Remote power generation
Renewables will become ‘the’ power source of the future for regional and remote Australia, with energy consumption set to be transformed by innovations in power generation, new lows in solar pricing and the anticipated rapid price reduction in batteries.
Clean Energy Finance Corporation (CEFC) CEO Oliver Yates said a pioneering solar and battery storage project in remote Western Australia, which has just become fully operational, demonstrates that renewable energy will increasingly become the preferred energy of choice.
The CEFC helped finance the innovative solar and storage project at Sandfire Resources’ DeGrussa Copper-Gold Mine, which will substantially reduce the mine’s diesel consumption and cut overall emissions.
“This is an important project of scale that demonstrates the potent combination of solar and battery storage and the benefits this brings to remote regions,” Yates said.
“DeGrussa has delivered a unique combination of an off-grid, high-capacity solar power array and battery storage fully integrated with an existing diesel-fired power station.
“The $40 million DeGrussa Solar Project has involved the installation of a 6 MW lithium-ion battery storage facility, powered by more than 34,000 solar PV panels on a 20-hectare site near the mine. The CEFC committed $15 million in debt finance to the project, which also received $20.9 million in recoupable grant funding from the Australian Renewable Energy Agency (ARENA).
“While this development also benefited from grant funding, the project shows the clear economic potential for off-grid renewables in regional and remote Australia. With this project now operational, and given the price reductions we are seeing in solar and batteries, the economics of remote solar and storage are becoming attractive even when oil prices are low.
“Soon remote communities and mines will be able to reduce the need for expensive trucked-in diesel used in dirty generators. This project demonstrates the financial, health and environmental benefits that moving towards renewable energy solutions can provide,” Yates said.
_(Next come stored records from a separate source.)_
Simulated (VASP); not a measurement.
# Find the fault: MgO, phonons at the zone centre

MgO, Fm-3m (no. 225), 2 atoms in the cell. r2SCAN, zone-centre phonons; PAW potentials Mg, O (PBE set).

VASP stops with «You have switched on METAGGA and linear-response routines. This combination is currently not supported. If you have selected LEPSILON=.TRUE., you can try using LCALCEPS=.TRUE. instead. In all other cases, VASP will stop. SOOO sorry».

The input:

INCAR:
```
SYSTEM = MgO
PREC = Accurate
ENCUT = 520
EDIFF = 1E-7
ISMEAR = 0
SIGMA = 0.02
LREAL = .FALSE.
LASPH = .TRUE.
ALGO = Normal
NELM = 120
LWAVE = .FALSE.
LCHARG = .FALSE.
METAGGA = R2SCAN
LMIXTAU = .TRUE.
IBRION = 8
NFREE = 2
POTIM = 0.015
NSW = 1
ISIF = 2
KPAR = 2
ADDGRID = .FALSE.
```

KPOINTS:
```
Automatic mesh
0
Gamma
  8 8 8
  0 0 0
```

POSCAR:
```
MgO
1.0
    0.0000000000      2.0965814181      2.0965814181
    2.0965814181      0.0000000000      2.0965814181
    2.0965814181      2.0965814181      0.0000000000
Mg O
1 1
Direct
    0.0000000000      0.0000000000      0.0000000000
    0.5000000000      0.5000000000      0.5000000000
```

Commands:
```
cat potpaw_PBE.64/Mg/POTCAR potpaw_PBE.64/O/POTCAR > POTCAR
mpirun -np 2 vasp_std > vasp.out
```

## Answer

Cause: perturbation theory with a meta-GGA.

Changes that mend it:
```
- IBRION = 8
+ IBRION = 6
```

In 2013, AECOM estimated that using diesel for electricity generation cost between $240 and $300/MWh (for diesel costs only) for larger mines and up to $450/MWh for communities and smaller industrial loads, depending on the efficiency of the diesel unit. By contrast, AECOM found that the levelised cost of electricity (LCOE) of solar PV on a typical remote mine site was around $226/MWh without grants or subsidies.
“Today the LCOE has fallen to below $100/MWh, meaning adding batteries to systems is increasingly making good economic sense,” said Yates.
The DeGrussa project is the largest integrated off-grid solar and battery storage project in Australia. The project is owned by leading French renewable energy firm Neoen, with juwi Renewable Energy responsible for the project development, EPC and O&M.
Perth-based surveying and infrastructure construction company OTOC Limited constructed the plant.
The project is expected to reduce the mine’s annual diesel consumption by about 5 million litres and cut carbon emissions by more than 12,000 tonnes of CO2 annually — a reduction of more than 15% based on reported emissions for the 2015 financial year.